Untitled — Python Coding — Nerchuko Academy

First to Roll a Six

MEDIUM

Amy and Brad take turns rolling a fair six-sided die. Whoever rolls a "6" first wins the game. Amy starts by rolling first.

What is the theoretical probability that Amy wins? (Conceptual/Mathematical)
Implement a simulation in Python to estimate this probability empirically.

Simulation Goal:

Your Python simulation should run a large number of game rounds (e.g., 10,000 or 100,000) and calculate the proportion of rounds won by Amy. This estimated probability should be close to the theoretical probability.

Function Signature for Simulation (Python):

import random

class Solution:
    def simulate_dice_game(self, num_simulations: int) -> float:
        # Your simulation code here
        pass
    
    # Optional: helper function for a single game round
    # def play_one_round(self) -> bool: # Returns True if Amy wins, False otherwise
    #     pass

Solution: Dice Game Probability & Simulation

The Game: Amy and Brad take turns rolling a standard six-sided die. The first person to roll a "6" wins. Amy goes first.

The Question: We want to figure out Amy's chances of winning. We'll do this in two ways: by calculating the exact mathematical probability and by running many simulated games in Python to see how often she wins.

Part 1: Theoretical Probability that Amy Wins

Let P(A wins) be the probability Amy wins. Let P(roll 6) = p = 1/6. Let P(not roll 6) = q = 5/6.

Amy can win on her first roll. Probability = p.

Or, Amy fails (q), Brad fails (q), then Amy wins on her second turn (which is the 3rd roll of the game). Probability = q * q * p = q²p.

Or, Amy fails (q), Brad fails (q), Amy fails (q), Brad fails (q), then Amy wins on her third turn (5th roll). Probability = q⁴p.

And so on. The probability Amy wins is the sum of these probabilities:

P(Amy wins) = p + q²p + q⁴p + q⁶p + ...

This is a geometric series: p * (1 + q² + (q²)² + (q²)³ + ...)

The sum of an infinite geometric series a + ar + ar² + ... is a / (1 - r), where |r| < 1. Here, the first term 'a' (of the series in parentheses) is 1, and the common ratio 'r' is q². So, the sum of (1 + q² + (q²)² + ...) = 1 / (1 - q²).

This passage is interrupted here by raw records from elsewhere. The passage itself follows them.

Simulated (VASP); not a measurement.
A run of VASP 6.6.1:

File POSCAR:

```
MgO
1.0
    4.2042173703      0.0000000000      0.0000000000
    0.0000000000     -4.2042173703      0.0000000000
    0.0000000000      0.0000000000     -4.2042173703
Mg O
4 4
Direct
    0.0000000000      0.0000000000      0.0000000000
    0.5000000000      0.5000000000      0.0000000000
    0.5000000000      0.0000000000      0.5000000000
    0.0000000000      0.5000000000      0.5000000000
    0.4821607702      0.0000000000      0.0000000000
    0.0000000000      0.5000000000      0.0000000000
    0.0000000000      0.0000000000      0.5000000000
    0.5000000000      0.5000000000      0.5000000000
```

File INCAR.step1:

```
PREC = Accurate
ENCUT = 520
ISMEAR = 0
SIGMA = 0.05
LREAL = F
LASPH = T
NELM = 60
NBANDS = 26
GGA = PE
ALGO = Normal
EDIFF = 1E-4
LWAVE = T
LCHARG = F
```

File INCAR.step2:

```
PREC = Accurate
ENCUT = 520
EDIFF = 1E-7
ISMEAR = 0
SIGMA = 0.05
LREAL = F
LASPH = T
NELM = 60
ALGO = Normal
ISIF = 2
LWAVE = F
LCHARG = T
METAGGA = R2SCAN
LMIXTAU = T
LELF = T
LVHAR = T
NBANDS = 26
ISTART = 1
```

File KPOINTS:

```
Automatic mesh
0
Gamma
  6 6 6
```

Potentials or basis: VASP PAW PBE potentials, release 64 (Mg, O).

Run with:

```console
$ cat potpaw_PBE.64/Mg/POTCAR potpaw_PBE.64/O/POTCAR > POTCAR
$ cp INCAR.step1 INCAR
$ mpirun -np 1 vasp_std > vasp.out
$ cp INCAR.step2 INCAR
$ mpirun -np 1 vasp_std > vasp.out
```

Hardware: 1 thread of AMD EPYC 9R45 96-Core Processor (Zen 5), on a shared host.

Therefore, P(Amy wins) = p * [1 / (1 - q²)] = p / (1 - q²).

Substitute p = 1/6 and q = 5/6:

P(Amy wins) = (1/6) / (1 - (5/6)²)
= (1/6) / (1 - 25/36)
= (1/6) / ((36-25)/36)
= (1/6) / (11/36)
= (1/6) * (36/11)
= 36 / (6 * 11)
= 6 / 11

So, the theoretical probability that Amy wins is 6/11 (approximately 0.54545...).

Part 2: Python Simulation to Estimate Probability

We'll simulate the game many times and count how often Amy wins.

import random

class Solution:
    def _roll_die(self) -> int:
        """Simulates rolling a fair six-sided die."""
        return random.randint(1, 6)

    def _play_one_round(self) -> bool:
        """
        Simulates one round of the game.
        Returns True if Amy wins, False if Brad wins.
        """
        while True:
            # Amy's turn
            if self._roll_die() == 6:
                return True  # Amy wins
            
            # Brad's turn
            if self._roll_die() == 6:
                return False # Brad wins (Amy loses)

    def simulate_dice_game(self, num_simulations: int) -> float:
        """
        Simulates the dice game for a given number of rounds
        and returns the estimated probability of Amy winning.
        """
        if num_simulations <= 0:
            raise ValueError("Number of simulations must be positive.")

        amy_wins_count = 0
        for _ in range(num_simulations):
            if self._play_one_round():
                amy_wins_count += 1
        
        return amy_wins_count / num_simulations

# Example Usage of Simulation:
# sol = Solution()
# num_trials = 100000
# estimated_prob_amy_wins = sol.simulate_dice_game(num_trials)
# print(f"After {num_trials} simulations:")
# print(f"Estimated probability Amy wins: {estimated_prob_amy_wins:.5f}")
# print(f"Theoretical probability Amy wins: {6/11:.5f} (which is {6/11})")

Complexity Analysis (Simulation):

Let K be num_simulations.

Time Complexity: O(K) on average. Each game round takes a constant number of rolls on average (related to the geometric distribution for waiting for a 6). Since the probability of rolling a 6 is 1/6, the expected number of rolls until a 6 is 6. The game ends much quicker than that because there are two players. The average number of turns per game is small and constant. So, K simulations take K * (avg_rolls_per_game) which is O(K).

Space Complexity: O(1), as we only use a few variables to keep track of counts and simulate rolls.

Key Takeaways for Interviews:

Theoretical First (If Possible): If you can derive the theoretical probability quickly (as with this geometric series), it's impressive to do so. It shows strong analytical skills.
Simulation Logic:
- Clearly define how a single round of the game is played, especially the turn-based nature.
- Use random.randint(1, 6) or random.choice([1,2,3,4,5,6]) for die rolls.
- Structure the simulation with a loop for many trials.
Clarity and Modularity: Breaking the simulation into a helper function for a single round (like _play_one_round) makes the code cleaner and easier to understand.
Law of Large Numbers: Mention that the accuracy of the simulation improves with a larger number of trials.
Seed for Reproducibility (Optional): For testing or debugging, you might mention setting random.seed(), but for a pure estimation, it's not strictly needed in the final function.